The sector has to become politically savvy and use emotive simple arguments such as there will be nowhere for DV victims (not survivors) to flee.  If you can’t flee will you always be a victim and not a survivor?  Such simple messages need to be forced onto the very top of the agenda and the sector has to grab that agenda with both hands and force that simple message onto the general public.

Even though there are only just under 4,000 refuge spaces in the UK, a tiny percentage of all supported housing, it is THE most important argument and a better public-facing argument than the policy could affect a million older persons in sheltered housing.  Once the general public is convinced, as they should rightly be, that any government is prepared to close all existing DV refuges then the policy is dead as a dodo.

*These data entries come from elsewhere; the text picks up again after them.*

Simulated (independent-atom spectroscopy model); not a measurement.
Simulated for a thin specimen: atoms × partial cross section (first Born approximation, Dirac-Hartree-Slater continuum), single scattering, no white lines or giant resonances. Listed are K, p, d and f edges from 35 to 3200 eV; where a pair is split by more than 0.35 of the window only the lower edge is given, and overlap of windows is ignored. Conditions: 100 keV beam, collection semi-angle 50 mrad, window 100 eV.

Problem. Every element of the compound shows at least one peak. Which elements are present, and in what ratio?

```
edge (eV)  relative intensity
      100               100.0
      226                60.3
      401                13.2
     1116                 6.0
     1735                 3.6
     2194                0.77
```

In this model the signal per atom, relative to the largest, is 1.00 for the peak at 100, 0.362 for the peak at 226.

The fact that the policy also closes all existing extra care (a concept the general public knows little about) and will close some sheltered housing are secondary concerns for the general public.  Yet sheltered housing needs the same simplistic and emotive arguments that Joe Public will easily understand.

If your Mother becomes infirm and can’t stay in the family home then she only has the choice of registered care – Mum is being put in a ‘home’ – as the only alternative for her to remain any modicum of independence in sheltered housing no longer exists.  The fact that Mum may well have to sell the family home to pay for registered care is also a huge public-facing argument.

None of those arguments are propagandist or hyperbole or scaremongering, they are all true and factual yet the sector struggles like crazy to get those simple and factual messages into the public domain.   The “Oh we can’t be seen to be political” excuse is often trotted out by the housing sector and it is excuse not explanation – and it is a bullshit one that has to change and quickly.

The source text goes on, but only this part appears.